Rights group, Survival International, said: "A group of 40 Bushmen have managed to return to their homes in the Central Kalahari Game Reserve this weekend despite a heavy police presence and attempts to persuade them to stay in the relocation camps.
"All the Bushmen in the convoy were allowed into the reserve by the wildlife guards at the gates, although some were only issued with temporary permits."
Last month, a court in the southern city of Lobatse ruled that hundreds of San Bushmen were wrongly forced out from the Kalahari Game Reserve after a marathon legal battle.
Bushmen 'driven out of Kalahari'
Since a group of about 200 indigenous Bushmen first filed an application in April 2002 - challenging their eviction from a game reserve - the case had become a cause celebre with the applicants gathering the backing of celebrities including Nobel laureate Archbishop Desmond Tutu and film star Colin Firth.
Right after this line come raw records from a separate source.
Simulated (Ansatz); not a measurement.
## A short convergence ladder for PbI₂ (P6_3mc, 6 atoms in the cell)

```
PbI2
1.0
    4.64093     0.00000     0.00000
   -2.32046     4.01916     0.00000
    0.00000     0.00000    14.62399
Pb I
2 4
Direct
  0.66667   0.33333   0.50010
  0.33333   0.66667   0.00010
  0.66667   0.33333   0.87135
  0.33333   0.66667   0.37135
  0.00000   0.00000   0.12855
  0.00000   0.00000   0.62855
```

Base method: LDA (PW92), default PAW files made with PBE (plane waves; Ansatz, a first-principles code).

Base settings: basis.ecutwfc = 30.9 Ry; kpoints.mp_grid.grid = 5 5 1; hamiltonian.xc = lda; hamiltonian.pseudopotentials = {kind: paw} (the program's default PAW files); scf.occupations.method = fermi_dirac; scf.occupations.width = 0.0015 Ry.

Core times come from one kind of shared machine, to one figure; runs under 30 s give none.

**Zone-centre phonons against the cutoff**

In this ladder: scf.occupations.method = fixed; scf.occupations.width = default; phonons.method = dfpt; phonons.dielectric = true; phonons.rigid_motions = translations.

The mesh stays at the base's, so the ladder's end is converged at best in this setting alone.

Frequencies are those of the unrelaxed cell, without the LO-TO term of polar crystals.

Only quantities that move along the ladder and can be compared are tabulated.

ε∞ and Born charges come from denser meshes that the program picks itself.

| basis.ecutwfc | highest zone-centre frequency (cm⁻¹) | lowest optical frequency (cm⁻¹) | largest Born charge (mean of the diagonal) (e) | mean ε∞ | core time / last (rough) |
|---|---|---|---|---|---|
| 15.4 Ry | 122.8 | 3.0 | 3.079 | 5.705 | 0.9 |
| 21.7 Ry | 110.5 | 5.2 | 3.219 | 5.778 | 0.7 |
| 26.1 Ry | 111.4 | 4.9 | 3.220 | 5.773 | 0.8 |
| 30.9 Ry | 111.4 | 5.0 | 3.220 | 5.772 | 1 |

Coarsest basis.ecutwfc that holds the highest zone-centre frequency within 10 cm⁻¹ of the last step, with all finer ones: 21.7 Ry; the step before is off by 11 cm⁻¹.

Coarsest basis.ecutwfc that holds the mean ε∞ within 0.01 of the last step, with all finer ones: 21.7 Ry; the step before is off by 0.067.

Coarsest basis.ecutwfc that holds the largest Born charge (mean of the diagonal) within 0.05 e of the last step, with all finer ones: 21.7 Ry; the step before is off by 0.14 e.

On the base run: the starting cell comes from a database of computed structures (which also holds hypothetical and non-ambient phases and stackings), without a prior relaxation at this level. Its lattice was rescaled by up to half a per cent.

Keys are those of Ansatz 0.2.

The Bushmen maintained that they were driven out of the Kalahari after vital supplies were cut off in order to make way for diamond mining, a claim the world's top diamond producer had denied.
Survival said Botswana police tried to convince the Bushmen to stay on at the New Xade camp, where they had been relocated, saying President Festus Mogae wanted to first talk to them, but they refused.
48 000 left in Botswana
Survival's director Stephen Corry said: "We hope that the authorities will not try to make life difficult for the Bushmen wanting to return home.
"The Bushmen are ecstatic and are full of gratitude for all those who supported them, both in Botswana and throughout the world."
The Botswana government had cut off water and food supplies to force the Bushmen out.
Once numbering millions, roughly 100 000 San were left in southern Africa, with almost half of them - 48 000 - in Botswana. Others were spread across Angola, Namibia, South Africa, Zambia and Zimbabwe.
The Botswana government said the brouhaha surrounding the Bushmen was fed by a western view of the "so-called Bushmen as some sort of exotic race living in splendid isolation from other peoples as subsistence hunter-gatherers".